The classrooms are crowded but quiet, far removed from the noise of the
harvest outside. In one room under a dome, 800 young men, their beards thickening
as they move in their final year into mature manhood, sit cross-legged rocking
on their haunches as a professor takes them through an interpretation of
a religious text. All students and teachers sit on straw mats on the floor.
Classes begin as the sun rises after prayers before dawn, and end again
with prayers after dusk. Infractions are punished by banishment from meals.
Serious disciplinary lapses lead to expulsion. Television is banned. Women
visitors are infrequent and must be veiled.
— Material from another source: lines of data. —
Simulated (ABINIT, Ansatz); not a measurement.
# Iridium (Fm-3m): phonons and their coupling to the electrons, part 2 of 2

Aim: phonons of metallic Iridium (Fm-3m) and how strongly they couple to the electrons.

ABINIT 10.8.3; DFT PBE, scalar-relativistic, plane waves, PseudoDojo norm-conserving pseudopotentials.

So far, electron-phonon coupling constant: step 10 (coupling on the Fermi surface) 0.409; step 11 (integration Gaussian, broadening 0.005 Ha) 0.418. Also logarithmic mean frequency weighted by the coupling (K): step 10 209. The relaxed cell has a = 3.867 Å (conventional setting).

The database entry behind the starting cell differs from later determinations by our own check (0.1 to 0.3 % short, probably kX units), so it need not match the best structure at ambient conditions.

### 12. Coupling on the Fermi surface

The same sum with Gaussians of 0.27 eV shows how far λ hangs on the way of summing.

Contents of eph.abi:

Dar-ul-uloom is a product of the Indian mutiny of 1857, a watershed for
India's Muslims. After Britain's victory ended the Muslim dominance of the
subcontinent, the school became the center of a forward-looking movement
that sought to reform and unite Muslim society in a country now ruled by
non-Muslim foreigners. The key was education. They were suspicious of Western
learning and British attempts to educate Indians to think like Englishmen.
The Deobandis, as they are called, sought to create a new generation of
learned Muslims, self-confident and able to use the revealed texts and Islamic
law as a roadmap for modern life. They opposed hierarchies in every form
and opened their doors to the poor, offering free education to all students.
The movement spread across India to Afghanistan and into Central Asia where
Russia was taking over the Muslim Khanates. Deobandi scholars were involved
in the anti-colonial struggle for India's independence. After India and
Pakistan achieved their independence in 1947, the Deobandis switched their
political focus to the "secular" governments that took Britain's
place. They sought to ensure Muslim rights were protected.
It is the political reputation of graduates from Deobandi schools that
has led some governments in the region to keep the Deobandi movement at
arm's length. India refuses to grant visas to students from abroad to study
at Dar-ul-uloom, fearful that another leader like the Taliban's Mullah Omar
might emerge in one of its neighbors. But the government has no problems
opening immigration doors to foreign students who wish to study at the country's
other great center of Islamic scholarship and revival †Aligarh Muslim
University.
The Deobandis do not like to be called fundamentalists. They say that is
a term that can apply to every religion. And they don't like the term "Islamic
terrorist" either. "Islam means peace," says Maulana Said
Palanpuri, the school's Arabic professor. "There are people who distort
God's teaching and we condemn them. But why do people in the West use the
term Islamic terrorist and not Christian terrorist or Jewish terrorist when
Christian and Jews commit atrocities?"
Cut off from television because of its "corrupting" influence
but getting their information from radio broadcasts and India's newspapers,
the students find it hard to believe that Osama bin Laden was behind the
suicide attacks in New York and Washington. Islamic solidarity is the first
truth. "Osama bin Laden is not a terrorist. His mission is to highlight
the problem the U.S. has done to the Arabs," one student on his way
to classes said. And then he adds, almost as an afterthought: "The
attack was a terrible shock and the perpetrators must be punished."
Within the Vice-chancellor's office, Maulana Marghoob says "they were
acts of individuals and were not something guided by religion. We condemn
the attacks." He said that suspects within the Muslim community who
carried out acts that did not correspond with Muslim teaching should be
tried by their co-religionists and not by others. Later he said that if
evidence were provided by the U.S. pointing to Osama bin Laden's guilt he
should be handed over to an "international tribunal" for trial.
Asked to explain the Taliban's actions in Afghanistan, the vice-chancellor
said: "I am not going to justify them. Nor am I going to criticize
them. Over time distortions have crept in [to Islam]. That is the case with
all religions."
But
this leading Deobandi scholar, like most Muslims from every walk of life
in South Asia, said the United States needed to "look within itself"
to find out the causes of the attacks. His contention: That Washington has
failed to even acknowledge that its policies in the Middle East, Iraq, and
Yugoslavia could be offensive to Muslims and less powerful countries. Initial
sympathy and support for the U.S., he says is waning. And this comes from
individuals who say that Islamic militancy is unacceptable because their
religion is based on peace. "Violence has no religion," says Professor
Saud Alam Qasmi, Head of Religious Studies at Aligarh Muslim University.
"If you kill one person you kill all humanity."